Record 16-time Grand Slam winner Roger Federer insists he still has his sights set on a return to the number one world ranking.
Federer has been in the shadow not only of long-time rival Rafael Nadal in recent times but now also man of the moment Novak Djokovic.
But the Swiss 29-year-old believes he can still return to the top of the tree, even though he trails Nadal by 3,500 points in the rankings.
"It's important for me to get back to world number one. I mentioned it after Wimbledon, it's a goal of mine and it's still very real and very possible," he said at a press conference here in Rome.
"I still have the World Tour Finals in my pocket, I don't have a Grand Slam in my pocket but if I win one it changes everything.
"But these guys (Nadal and Djokovic) are playing better than me and other players.
"Novak has won a lot of tournaments, like Rafa, but I'm getting closer.
"It's not like I'm struggling in the first or second round. It's a new situation with Novak not losing.
"But not much has changed for me from when I was number one. With (Andy) Murray or Novak or even Rafa occasionally in my draw it was always hard.
"Everyone is so consistent, it's not like you can say Murray is bad on clay or Rafael is bad on grass, everyone can play on every surface.
"I'm as optimistic as ever."
From 2003-2007 Federer was the undisputed best player in the world but then Nadal started to emerge as a very real threat to the Swiss's dominance.
And in 2008 when Nadal beat Federer in the Wimbledon final, a tournament Federer had virtually owned for the previous five years, the change-over was complete.

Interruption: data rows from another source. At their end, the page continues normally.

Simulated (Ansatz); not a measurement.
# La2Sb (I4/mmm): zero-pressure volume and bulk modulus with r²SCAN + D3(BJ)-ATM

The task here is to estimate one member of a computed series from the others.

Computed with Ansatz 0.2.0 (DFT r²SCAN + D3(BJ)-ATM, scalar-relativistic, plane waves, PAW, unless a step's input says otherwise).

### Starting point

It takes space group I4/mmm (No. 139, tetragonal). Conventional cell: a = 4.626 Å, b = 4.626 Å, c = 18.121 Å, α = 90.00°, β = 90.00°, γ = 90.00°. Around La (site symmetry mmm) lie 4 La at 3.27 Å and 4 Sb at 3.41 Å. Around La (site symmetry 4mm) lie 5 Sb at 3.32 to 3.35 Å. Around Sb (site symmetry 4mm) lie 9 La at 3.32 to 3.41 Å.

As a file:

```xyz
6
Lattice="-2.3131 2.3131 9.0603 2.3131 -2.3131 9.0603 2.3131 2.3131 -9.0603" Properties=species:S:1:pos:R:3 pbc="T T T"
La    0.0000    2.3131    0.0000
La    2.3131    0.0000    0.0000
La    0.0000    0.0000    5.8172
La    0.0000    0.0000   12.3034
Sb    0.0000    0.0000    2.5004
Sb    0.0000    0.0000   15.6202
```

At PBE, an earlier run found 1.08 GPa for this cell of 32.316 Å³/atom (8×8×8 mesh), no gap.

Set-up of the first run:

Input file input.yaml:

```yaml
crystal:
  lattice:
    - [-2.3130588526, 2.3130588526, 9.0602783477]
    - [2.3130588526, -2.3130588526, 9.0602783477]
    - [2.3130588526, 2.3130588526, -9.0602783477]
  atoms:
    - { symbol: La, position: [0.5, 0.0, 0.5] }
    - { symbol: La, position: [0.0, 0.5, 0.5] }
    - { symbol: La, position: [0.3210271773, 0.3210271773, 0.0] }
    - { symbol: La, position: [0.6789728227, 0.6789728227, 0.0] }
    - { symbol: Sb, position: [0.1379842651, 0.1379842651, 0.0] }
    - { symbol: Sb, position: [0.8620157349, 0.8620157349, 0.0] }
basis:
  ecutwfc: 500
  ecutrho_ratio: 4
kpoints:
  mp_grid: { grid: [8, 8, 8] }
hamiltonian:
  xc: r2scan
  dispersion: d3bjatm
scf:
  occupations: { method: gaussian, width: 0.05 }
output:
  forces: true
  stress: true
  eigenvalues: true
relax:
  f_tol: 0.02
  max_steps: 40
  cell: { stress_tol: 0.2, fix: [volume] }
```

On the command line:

Federer had to get used to his new status as number two in the world but last year he was also overtaken by Djokovic.
And now that Djokovic has beaten Nadal in a clay final, in Madrid last week, many would suggest that the baton is about to pass from the Spaniard to the Serbian.
It was the third time in a row this year that Djokovic has beaten Nadal in a Masters Series final.
He is also the Australian Open champion and remains unbeaten this year.
But Federer doesn't think too much should be read into that Madrid final.
"I thought Novak definitely had a chance to play for it, he's been playing well these last three months," he said.
"Madrid remains a quick clay court so he had a better chance to beat Rafa there if ever he was going to do it.
"It's always surprising to see Rafa lose on clay. It's just one tournament but another good one for Novak."
Federer denied that he is struggling to adapt to his new position slightly out of the limelight in comparison to his younger rivals.
"They deserve the (good) press, they've got a lot of it. It's good stories and I'm all for it.
"They've had a number of matches over the years, the same number as I've had with Rafa because they're playing many semi-finals and finals.
"There's a number of players behind waiting to stake their claim and I'm one of those.
"I've played all the semis since Wimbledon, apart from Monte Carlo. I had a close match with Rafa last week."
Federer begins his challenge here with a clash against Frenchman Jo-Wilfried Tsonga and he is wary of the physical threat his opponent poses.
"We haven't played that much, four times I think. We played at the beginning of this year (Federer won in straight sets in Dubai).
"He has the potential to play on clay even if his best surfaces are hard or grass or even indoors."